The other day I got a message from a reader. He said he’s been chasing a girl for months. He brought her gifts, showed his feelings, and kept trying to win her over. But she kept rejecting him. Now he feels depressed, empty, and uninterested in everything else in life.
Here’s the truth I told him.
One-sided pursuit doesn’t work. In relationships, if only one person is giving while the other person’s needs remain untouched, it’s nothing more than self-comfort. You might think your flowers, your words, or your devotion are powerful—but to her, if those things don’t solve her real pain point or desire, they don’t matter at all.
Think about the marketplace: even if a product is cheap, if the customer doesn’t need it, no one buys it. Love works the same way.
A real connection happens when your value meets another person’s need. That value could be emotional—like safety, joy, or comfort. It could be practical—like stability or social status. Or it could be spiritual—understanding, recognition, or shared growth. When your “charm” lines up with what the other person is missing, attraction feels natural.
Here’s a simple analogy. One-sided pursuit is like a salesman pushing a product nobody wants. The harder he pushes, the more annoyed the customer feels. But when the customer is already searching for a solution, and you happen to provide it, the deal closes effortlessly. That’s exactly how attraction works in love and relationships.
So stop thinking of love as begging. It’s not about proving yourself with effort—it’s about exchange. Only when you carry a certain value, and that value directly meets the other person’s need, will love grow naturally.
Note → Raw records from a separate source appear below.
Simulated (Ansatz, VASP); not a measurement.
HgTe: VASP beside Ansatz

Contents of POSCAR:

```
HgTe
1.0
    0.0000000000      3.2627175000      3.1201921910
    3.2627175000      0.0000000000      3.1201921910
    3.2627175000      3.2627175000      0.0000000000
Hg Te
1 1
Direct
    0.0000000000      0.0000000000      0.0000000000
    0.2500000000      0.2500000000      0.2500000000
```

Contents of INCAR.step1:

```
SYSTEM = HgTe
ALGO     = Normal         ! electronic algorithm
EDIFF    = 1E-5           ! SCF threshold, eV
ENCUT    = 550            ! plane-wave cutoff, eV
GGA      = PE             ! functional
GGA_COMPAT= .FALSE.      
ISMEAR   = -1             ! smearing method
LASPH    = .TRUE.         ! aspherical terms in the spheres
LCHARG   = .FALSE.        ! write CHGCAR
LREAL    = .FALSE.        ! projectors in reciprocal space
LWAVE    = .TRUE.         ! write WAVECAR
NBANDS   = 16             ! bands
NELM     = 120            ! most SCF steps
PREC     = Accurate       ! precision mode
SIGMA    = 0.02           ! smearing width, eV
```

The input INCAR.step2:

And what should you do in the meantime? Focus on yourself. When the flower blooms, butterflies and bees come on their own. You can’t control whether someone accepts you, but you can control your own growth. Read, exercise, improve your skills, build confidence. When you become stronger, happier, and more complete, you won’t have to chase love. The right person will recognize your value and walk into your life.
That’s the real lesson—whether you call it Maslow’s hierarchy of needs or the Charm-Need Theory. Love happens not because you try harder, but because your charm meets someone’s true need.